It was cold. Below freezing. Negative numbers. Cold in any temperature scale.
I prefer summer. We enjoyed 3 summers in a row (with a little springtime on the edges) while traveling the world, so why am I standing outside on a frozen lake?
Way black in the planning stages of our round the world trip, we asked Boy where he wanted to go on our travels, and at 7 years old, he named 3 things, one of which was Ice fishing. We did not make that stop while traveling and I’ve been delaying, hoping he would forget. But, he did not. So, making good on that long ago request, here I am, on a frozen lake with my now 11 year old.
We flew to Minneapolis from Dallas on an uneventful flight connecting through Chicago. No weather delays, but a sprint to our connection gate was still required due to regular travel hassles. This wasn’t our first visit to Minnesota, and we stayed downtown, in a place we had stayed before.
This trip was different, however. To begin with it was cold. Did I mention that? We stopped at the downtown Target store and bought an inexpensive sled and some long underwear. Properly layered, and barely able to move, we drove about 2 miles out of downtown to Theodore Wirth Park. A city green space and golf course in the summer, Wirth Park becomes a winter sports headquarters when the snow and ice arrive. We rented snowshoes for a trail hike and spent hours on the free, sledding hill, located on the 10th green.
The sledding hill
The Wirth Chalet, a place for trail maps and equipment rentals
Skis, ready to rent
Statues in the park
In a fortunate turn for ice fishing, the weather in Minnesota was well below 0 degrees F for nearly 10 days before we arrived. It was -10 most of our days, and dropped to -20 overnight during the time we were there. Except for a few flurries, it did not snow during our visit, but previously fallen snow was still on the ground.

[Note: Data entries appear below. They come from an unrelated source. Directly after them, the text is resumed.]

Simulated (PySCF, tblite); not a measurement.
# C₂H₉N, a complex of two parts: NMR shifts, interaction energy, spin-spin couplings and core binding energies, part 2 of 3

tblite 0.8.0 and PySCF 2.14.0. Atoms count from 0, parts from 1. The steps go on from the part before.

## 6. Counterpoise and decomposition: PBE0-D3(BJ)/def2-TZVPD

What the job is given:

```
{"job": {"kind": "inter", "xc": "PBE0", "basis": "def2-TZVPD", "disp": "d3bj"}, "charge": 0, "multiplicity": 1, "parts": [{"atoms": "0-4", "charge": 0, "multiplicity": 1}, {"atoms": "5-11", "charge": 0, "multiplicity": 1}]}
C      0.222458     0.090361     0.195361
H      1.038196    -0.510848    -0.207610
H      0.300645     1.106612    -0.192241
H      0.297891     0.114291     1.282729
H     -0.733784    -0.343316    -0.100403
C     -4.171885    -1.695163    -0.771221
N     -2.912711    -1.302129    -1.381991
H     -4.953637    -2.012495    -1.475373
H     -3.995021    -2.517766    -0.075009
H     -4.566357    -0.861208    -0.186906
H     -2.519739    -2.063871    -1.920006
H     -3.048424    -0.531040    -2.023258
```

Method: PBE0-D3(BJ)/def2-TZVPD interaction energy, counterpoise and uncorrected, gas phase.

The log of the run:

After our day of sledding and snowshoeing, we FINALLY went ice fishing. We drove to Lake Minnetonka, just outside Minneapolis. I was most nervous when I had to drive my rental car out on the ice. Though I didn’t fall through or slide away, I never felt completely secure when I found out the ice was only 18 inches thick. Surely it should be 5 or 10 feet thick before people drive on it, right?
Our guide, Dan, provided all the gear and expertise. This included the hut, a semipermanent building, think small mobile home, with a hole in the floor. It was rather comfy, and heated. We sat on chairs and were effectively indoors to catch our fish. It was even equipped with an underwater camera, so we could see when the fish were interested in the bait. This increased Boy’s success rate exponentially! He caught dozens of fish. We released them all, as we had no plans to cook any fish in our hotel room. Boy worked on a Boy Scout fishing merit badge, and even I caught a couple of fish.
After some success indoors, we tried fishing outdoors and Boy drilled a new hole in the ice with the help of our guide. It was tougher work without the underwater camera, and was extremely cold, so after 20 minutes or so, Boy decided inside was better.
Driving and parking on the frozen lake
Drilling a new hole, outdoors
A new hole in the ice
We finished our Minnesota trip by warming up at the INDOOR amusement park at Mall of America. I could finally feel my fingers!
Right, ice fishing is off the list. Now, let’s plan a warmer trip. Northern Lights and an Ice hotel can wait.